Trump is only amplifying what Republicans have been saying for years.
Updated by German Lopez @germanrlopez email@example.com Oct 17, 2016, 4:30p
Donald Trump is very publicly freaking out about election fraud. He has tweeted multiple times about it, complaining that the election will be rigged against him — conveniently, as Hillary Clinton’s lead in the polls continues to grow.
It’s really no mystery where all this bluster — with no evidence of actual voter fraud to back it up — came from: the Republican Party.
Over the past few years, Republicans in many states took an opportunity — enabled by a 2013 Supreme Court ruling — to pass a series of new restrictions on voting. Critics said the restrictions disproportionately hurt minority voters. But Republican backers, at least in public, have pointed to a single issue to defend the measures: voter fraud.
A previous report by the US Department of Justice captured the sentiment among many Republicans: Rep.? Sue Burmeister, a lead sponsor of Georgia’s voter restriction law, told the Justice Department that “if there are fewer black voters because of this bill, it will only be because there is less opportunity for fraud. [Burmeister] said that when black voters in her black precincts are not paid to vote, they do not go to the polls.” Other Republicans, such as North Carolina Gov. Pat McCrory and Iowa Rep. Steve King, have similarly warned about the dangers of voter fraud.

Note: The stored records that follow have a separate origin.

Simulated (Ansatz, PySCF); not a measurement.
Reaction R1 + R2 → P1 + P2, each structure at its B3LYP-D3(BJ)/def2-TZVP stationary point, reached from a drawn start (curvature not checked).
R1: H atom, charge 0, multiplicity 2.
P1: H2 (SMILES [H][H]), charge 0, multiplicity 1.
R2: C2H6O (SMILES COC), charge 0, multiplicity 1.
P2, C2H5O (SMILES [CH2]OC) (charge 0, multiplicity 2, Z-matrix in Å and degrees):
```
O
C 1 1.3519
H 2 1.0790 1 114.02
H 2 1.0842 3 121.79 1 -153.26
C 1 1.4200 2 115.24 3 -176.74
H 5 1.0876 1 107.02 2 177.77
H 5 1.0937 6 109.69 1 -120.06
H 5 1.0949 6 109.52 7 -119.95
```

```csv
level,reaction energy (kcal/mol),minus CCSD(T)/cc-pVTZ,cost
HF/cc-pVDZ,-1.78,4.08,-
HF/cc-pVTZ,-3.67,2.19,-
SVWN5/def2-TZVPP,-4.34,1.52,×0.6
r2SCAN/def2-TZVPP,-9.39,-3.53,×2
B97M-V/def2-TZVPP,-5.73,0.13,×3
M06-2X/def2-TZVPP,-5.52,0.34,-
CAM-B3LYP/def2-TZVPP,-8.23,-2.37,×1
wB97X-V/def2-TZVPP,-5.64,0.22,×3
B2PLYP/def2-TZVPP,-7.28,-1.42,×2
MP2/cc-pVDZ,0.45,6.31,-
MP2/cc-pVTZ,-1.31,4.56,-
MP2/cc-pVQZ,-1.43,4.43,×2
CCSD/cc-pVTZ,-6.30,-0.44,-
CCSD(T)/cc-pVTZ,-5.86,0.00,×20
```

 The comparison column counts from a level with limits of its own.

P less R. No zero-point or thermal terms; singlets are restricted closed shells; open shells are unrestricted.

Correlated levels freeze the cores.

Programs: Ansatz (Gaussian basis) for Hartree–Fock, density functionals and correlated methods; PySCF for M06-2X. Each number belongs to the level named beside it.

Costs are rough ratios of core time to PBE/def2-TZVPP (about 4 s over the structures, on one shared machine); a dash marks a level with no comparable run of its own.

Trump isn’t even the first Republican presidential candidate to raise concerns about voter fraud. Back in 2008, many Republicans, with the support of conservative media outlets like Fox News, pushed concerns that ACORN — a community organization that focused in part on registering African-American voters — was engaging in mass-scale election fraud. At the time, Republican nominee John McCain warned that ACORN “is now on the verge of maybe perpetrating one of the greatest frauds in voter history in this country, maybe destroying the fabric of democracy.”